Editor's note: Wajid Shamsul Hasan is a former Pakistani High Commissioner in Britain. He is a friend and adviser to Benazir Bhutto.
LONDON, England -- Born into one of the most famous political families on the Asian sub-continent, Benazir Bhutto, the former prime minister of Pakistan, was raised to withstand constant public scrutiny.
Wajid Shamsul Hasan (right) argues the threat of violence will not deter Benazir Bhutto, Pakistan's former leader.
A bright student, Bhutto had academic insight that brought her success at Harvard University and the University of Oxford. While in school, she wanted to be a journalist or a foreign policy expert, but she soon found herself plunged into politics.
I got the first glimpse of Bhutto when she accompanied her father, President Zulfikar Ali Bhutto, to the Indian city of Simla for a summit with Prime Minister Indira Gandhi to negotiate an agreement for peace in 1972.
As a member of the media team in Mr. Bhutto's entourage, I saw in the younger Bhutto the making of another great female leader. In her early 20s, she carried herself with grace, stately dignity and striking confidence.
The military coup against her father in 1977, followed by his judicial murder in 1979, catapulted her into politics to complete the elder Bhutto's mission of empowering his people.
As the leader of the country's biggest party -- the Pakistan People's Party -- Bhutto has not given up her father's mission of transforming Pakistan into a modern democracy with equality for all its citizens.
Because she has dared to challenge Pakistan's regressive forces and a pro-status quo establishment, Bhutto has braved more than two decades of persecution and prosecution. She has proven her political prowess by holding the People's Party together while in exile.
Bhutto's popularity has been sustained even though she's been a target of disinformation and faced a host of unproven charges of corruption --- charges that even her main political rival, General Pervez Musharraf, acknowledged as politically motivated.

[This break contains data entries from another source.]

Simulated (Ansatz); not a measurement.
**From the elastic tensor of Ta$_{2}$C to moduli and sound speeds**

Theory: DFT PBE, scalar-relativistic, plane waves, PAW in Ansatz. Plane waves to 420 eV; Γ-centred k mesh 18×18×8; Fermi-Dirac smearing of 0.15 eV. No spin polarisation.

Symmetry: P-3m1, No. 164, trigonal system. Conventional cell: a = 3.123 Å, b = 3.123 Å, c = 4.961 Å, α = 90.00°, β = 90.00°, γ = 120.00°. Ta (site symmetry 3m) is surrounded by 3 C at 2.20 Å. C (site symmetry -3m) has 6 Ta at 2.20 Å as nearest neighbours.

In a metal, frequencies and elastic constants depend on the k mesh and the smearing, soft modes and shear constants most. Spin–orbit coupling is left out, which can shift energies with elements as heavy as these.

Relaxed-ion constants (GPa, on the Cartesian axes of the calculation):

It came as a rude shock to Bhutto's opponents when she received an unprecedented welcome in Karachi last week as "the daughter of their destiny." The people's carnival that converted Karachi into a "mini-Pakistan" was marred by two suicide bombings aimed at killing her. She survived, but more than 130 others were killed, over 500 injured.
So far no one has claimed responsibility. Meanwhile, the government has rushed to introduce Bhutto-specific laws to curtail her political activities.
Will she be deterred by such cowardly acts of hidden faces to keep her away from her people? Most certainly not!
The attacks have strengthened the confidence of the masses in her leadership and in her democratic mission of empowering the people. She wishes to empower the people not only to better their own lot but to get rid of extremism, terrorism and intolerance, forces that are pushing Pakistan to the edge of failed statehood.
I have known Bhutto closely. She is brave, bold and courageous and she will not be intimidated.
Once, I accompanied Bhutto as she went to offer her condolences after the death of a party worker. When we reached the family's street, located in the heart of armed opposition, gunfire could be heard.
It was intended to scare Bhutto off, so she wouldn't go to the deceased worker's house. We advised her to return home as the gunfire boomed all around.
"Nothing doing. We must go on," she said. "If we turn back now those trying to scare us will ingrain permanent fear in the locality especially for the aggrieved family of the victim. We must break the siege of fear and send the message to the gangsters that no amount of gunfire can deter us."
It is a message that resonates today.